In a series of emails
Chris Freeland,
David Shorthouse, and I have been discussing DOIs in the context of the Biodiversity Heritage Library (BHL). I thought it worthwhile to capture some thoughts here.
In an email Chris wrote:
Sure, DOIs have been around for a while, but how many nomenclators or species databases record them? Few, from what I've seen - instead they record citations in traditional text form. I'm trying to find the middle ground between guys like the two of you, who want machine-readable lit (RDF), and most everyone else I talk with, including regular users of Botanicus & BHL, who want human-readable lit (PDF). I'm not overstating - it really does break down into these 2 camps (for now), with much more weight over on the PDF side (again, for now).

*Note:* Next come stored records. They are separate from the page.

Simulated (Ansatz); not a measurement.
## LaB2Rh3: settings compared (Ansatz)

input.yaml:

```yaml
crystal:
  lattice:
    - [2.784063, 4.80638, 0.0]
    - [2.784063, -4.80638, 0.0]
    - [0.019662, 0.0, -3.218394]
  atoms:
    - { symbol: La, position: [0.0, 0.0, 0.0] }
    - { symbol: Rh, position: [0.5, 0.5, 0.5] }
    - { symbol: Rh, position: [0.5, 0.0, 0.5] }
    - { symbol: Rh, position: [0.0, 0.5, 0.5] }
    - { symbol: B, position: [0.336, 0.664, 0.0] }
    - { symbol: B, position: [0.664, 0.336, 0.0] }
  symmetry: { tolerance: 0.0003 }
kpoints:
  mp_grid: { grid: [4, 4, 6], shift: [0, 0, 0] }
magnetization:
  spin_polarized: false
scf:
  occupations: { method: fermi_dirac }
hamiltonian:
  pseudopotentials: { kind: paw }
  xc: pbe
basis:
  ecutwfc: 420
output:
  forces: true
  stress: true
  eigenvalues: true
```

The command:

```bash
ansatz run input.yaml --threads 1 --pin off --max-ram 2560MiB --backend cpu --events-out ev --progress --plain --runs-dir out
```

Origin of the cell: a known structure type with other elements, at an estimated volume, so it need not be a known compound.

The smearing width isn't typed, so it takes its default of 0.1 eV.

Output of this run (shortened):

I think the perception that there are two "camps" is unfortunate. I guess for a working taxonomist, it would be great if for a given taxonomic name there was a way to see the original publication of the name, even if it is simply a bitmap image (such as a JPEG). Hence, a database that links names to images of text would be a useful resource. If this is what BHL is aiming for, then I agree, DOIs may seem to be of little use, apart from being one way to address the issue of persistent identifiers.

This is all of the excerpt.